11 years. I've been running for 11 years, that is half my life. What started out as a sport in 6th grade has become my metaphor for life. Some say life is like a race, but that is not what I'm saying. Life is like running.
I have good days in running, I have bad days in running. There are days where I jump out of bed to run and days where I roll over and punch the snooze button one more time. Some days are easy, some days I just get through, and some days are hard. There are days when I get that runner's high and feel as if I could run forever. My feet are light as feathers and my lungs just drink in the air. Then there are days where my arms pump and my legs turn over in a mechanical mindless sort of way. On the rough days my abdomen pinches, my head pounds, and my shoes seem to be super-glued down.
As I run the scenery is constantly changing around me. The seasons bring rain, wind, sunshine, snow, heat, and cold. The ground beneath my feet is hard, mushy, or dusty. The path ahead is flat, hilly, smooth, uneven, or full of obstacles. Sometimes the path winds out of sight and I can hardly see where I am going, other times it stretches straight before me going on for miles and miles. Every now and then I come to a split or intersection in the path and I have to choose which way to go. I don't know what each path will be like, whether it will be an easy downhill or a rocky curving climb.
Sometimes I run with other people. Our paths will cross and for a time I have someone to share my scenery and path. Someone to boost me forward and encourage me when I don't feel so great. Sometimes I run alone. Sometimes for a short time, and sometimes for miles.
The days are easy or difficult depending on how I feel, the path, the scenery around me, and if I'm running with others. Some days I can run fast with light feet on the flat, gravel roads, chatting with a friend, under the clear blue skies. Other days it is a bit slower taking all I have to face the pelting rain alone on the puddle covered roads with the cold air stinging my lungs. Fast or slow I still run on.

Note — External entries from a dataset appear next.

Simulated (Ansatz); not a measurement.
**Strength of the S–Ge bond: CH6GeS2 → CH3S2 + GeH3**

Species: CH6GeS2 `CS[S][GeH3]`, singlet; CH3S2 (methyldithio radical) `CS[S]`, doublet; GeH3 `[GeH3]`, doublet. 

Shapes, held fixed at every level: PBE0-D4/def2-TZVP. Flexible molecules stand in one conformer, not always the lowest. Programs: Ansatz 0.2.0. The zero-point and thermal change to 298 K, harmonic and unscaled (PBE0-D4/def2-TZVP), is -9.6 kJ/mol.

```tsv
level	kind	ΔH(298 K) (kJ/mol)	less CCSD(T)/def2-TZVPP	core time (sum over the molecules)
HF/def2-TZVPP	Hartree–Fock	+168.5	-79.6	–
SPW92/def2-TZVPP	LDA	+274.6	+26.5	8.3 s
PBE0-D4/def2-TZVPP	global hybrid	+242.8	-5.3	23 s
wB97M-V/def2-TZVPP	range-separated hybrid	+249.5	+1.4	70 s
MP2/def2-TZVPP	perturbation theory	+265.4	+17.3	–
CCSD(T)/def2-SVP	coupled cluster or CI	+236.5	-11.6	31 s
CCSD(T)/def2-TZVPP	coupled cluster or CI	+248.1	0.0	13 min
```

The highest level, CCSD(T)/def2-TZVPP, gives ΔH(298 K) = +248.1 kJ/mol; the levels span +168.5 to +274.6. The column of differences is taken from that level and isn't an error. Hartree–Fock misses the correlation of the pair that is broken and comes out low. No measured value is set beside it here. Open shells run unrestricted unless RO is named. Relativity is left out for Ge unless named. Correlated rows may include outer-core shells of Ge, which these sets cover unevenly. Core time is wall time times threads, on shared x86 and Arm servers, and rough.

Occasionally, there have been times where I slow down and even stop. I am injured and the pain so great I cannot move forward. The path is perilous, rocky, and I cannot see what is before me. The pain pierces me and I am a crumpled heap in the path grasping at my injury. I am alone. In time I will crawl, stand up, walk, and even run. How long it will take I don't know, each injury is different. But I do know I will run again, I always do . . . no matter the path, the scenery, how I feel, or who I am with . . . I press on (Philippians 3:12-14, 4:11-13).